5.20.2004

Strange sightings from today's lunch hour:

1. Guy sitting atop a large boulder, in the middle of his office park lawn, talking on his cellphone.

2. Dead porcupine on the curb, as if he was about to cross the street, then laid down and died.

3. Two crows chasing a smallish red hawk across the sky over I-95, as if away from their nest.

4. In the checkout line at Target, a very well-behaved little boy (unusual enough by itself) "helping" his mom by carrying a rolled up bath mat on his head.

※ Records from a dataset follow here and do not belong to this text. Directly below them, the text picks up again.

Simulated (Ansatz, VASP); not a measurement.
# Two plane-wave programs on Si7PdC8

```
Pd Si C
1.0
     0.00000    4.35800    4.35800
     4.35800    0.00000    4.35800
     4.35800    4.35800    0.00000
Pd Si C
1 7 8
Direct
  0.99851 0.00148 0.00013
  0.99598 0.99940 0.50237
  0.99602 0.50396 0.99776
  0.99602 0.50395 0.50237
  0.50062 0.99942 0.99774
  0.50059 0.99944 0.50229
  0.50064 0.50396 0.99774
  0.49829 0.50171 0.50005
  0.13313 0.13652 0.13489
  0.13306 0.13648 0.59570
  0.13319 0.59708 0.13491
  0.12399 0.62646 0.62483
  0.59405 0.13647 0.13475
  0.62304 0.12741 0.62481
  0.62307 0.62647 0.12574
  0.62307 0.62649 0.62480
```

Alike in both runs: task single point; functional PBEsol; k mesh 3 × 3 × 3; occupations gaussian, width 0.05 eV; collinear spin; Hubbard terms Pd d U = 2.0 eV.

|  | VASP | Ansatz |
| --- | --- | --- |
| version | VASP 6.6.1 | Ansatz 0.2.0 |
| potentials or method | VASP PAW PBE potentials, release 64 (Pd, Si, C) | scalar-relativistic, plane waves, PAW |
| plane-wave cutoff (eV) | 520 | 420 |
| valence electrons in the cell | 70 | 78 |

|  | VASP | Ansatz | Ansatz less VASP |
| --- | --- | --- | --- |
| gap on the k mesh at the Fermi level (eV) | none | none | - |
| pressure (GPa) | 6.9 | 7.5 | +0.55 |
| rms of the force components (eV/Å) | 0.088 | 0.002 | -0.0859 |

5. On Rt. 3 at my exit, the ultimate Bad Camry Driving moment: a green Camry I'd been following for a while somehow misinterpreted the signs for the exit, peeled right about 50 yards ahead of the offramp into the construction area (they've been widening Rt. 3 for like 18 months), drove BEHIND a line of Jersey barriers and then rejoined the offramp. There was fresh asphalt over there, but there are big orange pylons and it's pretty clear that the lane is not yet in use -- he's lucky he didn't swerve off into the woods or the big ditch on the righthand side, seeing as there's no guardrail yet. I gave him a look as I pulled up next to him at the bottom of the ramp, and he appeared -- in classic Camry driver fashion -- blissfully unaware.

1 comment:

Nathaniel said...

So many bad Camry stories, they could fill their own blog! In Other Dumb Idiots News--

Earlier this week, I was at a red light on Main Street in Waltham. On the opposite side of the intersection, a group of 6 teenage girls (maybe freshmen) were standing on the corner. The *moment* the light turned green, the first girl started across the crosswalk, headed across my lane. I stomped on the brakes. Now I'm sitting directly in the middle of the intersection, and the girl has stopped two steps from the curb. All the other girls are on the curb. I give her a full 2 seconds. She stares at me and she doesn't move. I then lift off the brake and she simultaneously starts crossing in front of me again. I stomp on the brake again. This time, I lift my arms up and say *cross already!* (the sunroof was open so she heard me.) At this point the lead idiot and her gang all cross, giggling. One of them says "sorry", lamely. I then stomp on the gas, crushing the slowest girl under my tires. I cackle maniacally as I drive off.